1

In a Java program, I want to find out all the occurrences in a given String of these substrings: $$, or $\d (the symbol '$' followed by an integer).

My problem started when I added an additional constraint stating that a match occurs only if the matched string is not part of a substring limited by certain sequence of characters.

For example, I want to ignore the matches if they are part of a substring surrounded by "/{" and "/}".

The following example brings all the occurrences of $$, or $\d, but does not considere the additional constraint of ignoring the match if it is inside "/{" and "/}".

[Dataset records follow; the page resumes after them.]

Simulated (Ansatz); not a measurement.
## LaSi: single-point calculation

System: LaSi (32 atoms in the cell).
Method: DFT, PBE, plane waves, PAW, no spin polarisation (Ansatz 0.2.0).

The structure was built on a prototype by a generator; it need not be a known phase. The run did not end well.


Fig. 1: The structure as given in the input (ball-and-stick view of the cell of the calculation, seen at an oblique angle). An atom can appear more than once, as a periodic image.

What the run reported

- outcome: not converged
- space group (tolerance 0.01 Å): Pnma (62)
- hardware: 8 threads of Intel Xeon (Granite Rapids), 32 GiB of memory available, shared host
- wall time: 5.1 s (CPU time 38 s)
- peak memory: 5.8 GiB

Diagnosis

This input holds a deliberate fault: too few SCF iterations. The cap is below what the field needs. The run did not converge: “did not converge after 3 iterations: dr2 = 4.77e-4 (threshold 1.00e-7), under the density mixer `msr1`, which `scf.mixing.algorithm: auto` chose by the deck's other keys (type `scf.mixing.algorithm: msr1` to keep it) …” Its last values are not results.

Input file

public static final String PARAMETERS_PREFIX = "$";
public static final String ALL_PARAMS_SUFFIX = "$";
public static final String BEGIN_JAVA_EXPRESSION = "/{";
public static final String END_JAVA_EXPRESSION = "/}";
...
String test = "$1 xxx $$ " //$1 and $$ are matches
  + BEGIN_JAVA_EXPRESSION + "xxx $2 xxx" + END_JAVA_EXPRESSION; //$2 SHOULD NOT be a match
Set<String> symbolsSet = new LinkedHashSet<String>();
Pattern pattern = Pattern.compile(Pattern.quote(PARAMETERS_PREFIX)+"(\\d+|"+Pattern.quote(ALL_PARAMS_SUFFIX)+")");
Matcher findingMatcher = pattern.matcher(test);
while(findingMatcher.find()) {
  String match = findingMatcher.group();
  symbolsSet.add(match);
}
return new ArrayList<String>(symbolsSet);

In addition to find the keywords that are not part of certain substring, I want to be able to replace afterwards only those keywords by certain values. Then, the option of just removing everything between the delimited characters before doing the match probably will not help, since afterwards I need to be able to get the original string with the matched tokens replaced by certain values, and the tokens inside the delimited region should be left without modifications. This should be easy if I found the right regex.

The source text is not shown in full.